The lawn grows uncontrollably in the novel, and the grass ultimately takes revenge and crushes cities like a green giant. Whether or not author Ward Moore chose the L.A. lawn as apocalyptic threat to satirize the post-war suburban ideal home, that desire for the well-kept, highly manicured, continually-irrigated, pesticide-laden, weed-free, grassy lawn has long been seen as an “American obsession.”

In the Los Angeles region, the private yard and its lawn became a replacement for public space and a contribution to its privatization. With the detached, single family house as the idealized dwelling, family relaxation, children’s play and social events could take place in back and front yards, reducing or sometimes substituting for public parks, playgrounds, and civic plazas. Lawns also became a target of opportunity for lawn-care and herbicide businesses that saw the industrial lawn as a profit center. 

For many suburban developers and residents, the lawn became central to the character and identity of the suburban home. While the dominant image of yard space in Southern California in the late 19th and early 20th centuries may have been the productive landscape of a hobby orchard, desire for a tidy front lawn emerged with the 1920s residential boom. Private developers of garden suburbs included landscaped setbacks on each property that visually merged into ribbons of green in front of homes. In 1934, the City of LA passed a yard ordinance requiring that all residences have yard space, cementing the detached dwelling surrounded by landscaping as the region’s dominant urban form.

The 1950s “super green lawn look,” nurtured by irrigation and dependent, particularly in Southern California, on low, flat-rate water bills and unlimited water supplies from distant sources, is today in trouble.  While UCLA researchers conducting an archaeology of daily life in Southern California have documented that the rise of electronic entertainment has significantly reduced the amount of time that middle class homeowners spend in their back yards, it is the severe drought that California has experienced since 2012 that has led to a major shift in consciousness and policymaking.

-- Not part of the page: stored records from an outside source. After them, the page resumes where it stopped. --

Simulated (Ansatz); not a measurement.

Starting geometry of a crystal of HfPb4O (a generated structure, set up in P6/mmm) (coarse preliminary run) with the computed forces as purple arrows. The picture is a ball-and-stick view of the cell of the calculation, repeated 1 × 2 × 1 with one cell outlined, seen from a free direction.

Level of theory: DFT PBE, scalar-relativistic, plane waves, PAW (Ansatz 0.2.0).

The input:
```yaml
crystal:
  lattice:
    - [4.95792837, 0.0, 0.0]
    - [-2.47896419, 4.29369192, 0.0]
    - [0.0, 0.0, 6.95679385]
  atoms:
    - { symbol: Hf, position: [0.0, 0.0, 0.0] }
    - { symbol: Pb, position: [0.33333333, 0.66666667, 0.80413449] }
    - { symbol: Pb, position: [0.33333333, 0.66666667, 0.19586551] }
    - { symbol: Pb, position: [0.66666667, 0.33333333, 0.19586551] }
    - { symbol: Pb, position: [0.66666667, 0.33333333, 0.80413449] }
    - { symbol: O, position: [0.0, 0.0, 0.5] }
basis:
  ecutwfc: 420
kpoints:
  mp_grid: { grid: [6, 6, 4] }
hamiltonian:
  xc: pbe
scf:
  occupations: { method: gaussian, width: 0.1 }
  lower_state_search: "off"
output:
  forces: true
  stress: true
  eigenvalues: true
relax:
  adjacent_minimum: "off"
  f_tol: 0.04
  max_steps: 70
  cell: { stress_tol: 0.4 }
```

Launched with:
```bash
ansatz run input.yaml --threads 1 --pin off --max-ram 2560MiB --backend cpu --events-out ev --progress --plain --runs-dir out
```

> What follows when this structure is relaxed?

As early as 1980, a group of LA water activists, led by the indomitable Dorothy Green, began to talk about a “landscape ethic,” focused on the 40-50 percent of water in urban areas used primarily for landscaping. Green died in 2008, but today  neighborhood social pressures have shifted from decrying residents with dry or unkempt yards, to “drought shaming” of households perceived to over-water, especially wealthy residents or celebrities who appear to be buying their way out of conservation efforts.

Restrictions, incentives and changing attitudes have added up to an unprecedented “attack” on the lawn, to paraphrase the title of a project by LA artist Fritz Haeg. Expanses of green, irrigated turf are giving way to an assortment of succulents and cacti; crushed granite, bark or mulch; dead or dying lawns; raised bed gardens; hardscapes like concrete, brick or pavers; even artificial turf and gravelscape.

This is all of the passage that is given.